I’ve got little skin in this game, but wanted to point out a few things.

The “docs-as-code” movement has been growing in popularity over the past several years. Most new startup FOSS projects don’t use wikis. If they do, they use the built-in wiki in the repo service they’re using. And even then, they stop if it becomes more than a few pages and switch to a docs repo built on Markdown or RST formatted text files, using CI to deploy to a static site.

There are probably lots of articles about this, but one that came to my mind from the “corporate world” was The Biggest Disadvantages of Using Corporate Wikis | Bloomfire and is just as applicable to FOSS communities. Such reasons that wikis have fallen out of favor for documentation, have led to services like ReadTheDocs becoming just as ubiquitous as GitHub, etc.

Also in open source projects, it’s important to think critically (and realistically!) about documentation. Especially how it will be maintained and by whom. Spoiler alert: Users never come in meaningful numbers to maintain and edit documentation beyond occasional typo fixes. This is another reason why “docs as code” has become the dominant strategy: The workflow fits in well with existing development practices – even if there are “dedicated resources” doing documentation, the process of code review and releases alongside software releases “just makes sense” for development projects. The Write The Docs community of documentarians have a good guide on this here: A beginner’s guide to writing documentation — Write the Docs.

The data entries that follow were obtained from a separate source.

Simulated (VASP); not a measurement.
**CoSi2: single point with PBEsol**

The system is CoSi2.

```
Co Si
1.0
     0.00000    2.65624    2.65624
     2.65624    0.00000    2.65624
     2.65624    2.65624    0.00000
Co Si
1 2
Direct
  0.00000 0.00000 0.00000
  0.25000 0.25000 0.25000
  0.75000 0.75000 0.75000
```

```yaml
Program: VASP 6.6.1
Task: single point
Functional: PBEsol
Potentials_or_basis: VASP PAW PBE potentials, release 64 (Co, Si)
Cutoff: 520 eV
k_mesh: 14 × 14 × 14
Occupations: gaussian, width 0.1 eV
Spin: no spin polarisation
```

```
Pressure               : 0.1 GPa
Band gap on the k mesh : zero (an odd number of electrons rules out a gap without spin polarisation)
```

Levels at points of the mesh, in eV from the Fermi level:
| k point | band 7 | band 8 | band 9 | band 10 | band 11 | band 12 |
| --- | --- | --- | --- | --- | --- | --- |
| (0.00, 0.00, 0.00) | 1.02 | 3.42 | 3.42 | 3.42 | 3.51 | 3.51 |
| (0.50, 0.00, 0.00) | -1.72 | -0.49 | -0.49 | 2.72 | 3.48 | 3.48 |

Some examples of well-planned static site documentation for FOSS projects:


To be accurate: The tools already available to the LH community currently support static docs sites through the GitHub/GitLab Pages feature. It is not necessary per se to roll out a separate server and/or tools to accomplish documentation that using tools that are generally accepted by the FOSS world as easy to write & easy to maintain. Which reminds me:

The above behavior is not the normal workflow for maintenance of most documentation static sites, unless someone is wanting to do a massive structural rework of the doc site. Each page offers a link to its repository home, and then the user could propose edits right in the browser. A real-world example:

  1. Go to https://kotlinlang.org/docs/reference/. Find something you want to change.
  2. Click the Edit Page button.
  3. Sign in to GitHub if necessary, create an account if need be.
  4. Click the big green Fork this repository and propose changes button.
  5. Edit the page in the in-browser editor.
  6. Click the green Propose file change button.

This process does not require any knowledge of git, checkouts, pull requests, anything beyond what someone would need to know to edit any popular wiki platform’s page.

The doc site maintainers then have a pull request to review and merge if they think the changes are correct. Upon commit, the site is automatically re-rendered and deployed. Putting the review process here (which does require a bit of advanced knowledge, by those that already have it) is actually a good thing, because it reduces spam and other vandalism and/or changes that disrupt the planned structure of the documentation.


Generally, my professional recommendation for anyone wanting to build infrastructure, is to be conservative and only deploy new tools when one is certain that they can’t do what they need with what they currently have. This is especially true in open source projects where resources are scarce. Here’s a good explanation of why:

So, I’d definitely encourage folks to explore existing/available tools before adding more complexity.

We discussed this at length. We decided on the wiki model.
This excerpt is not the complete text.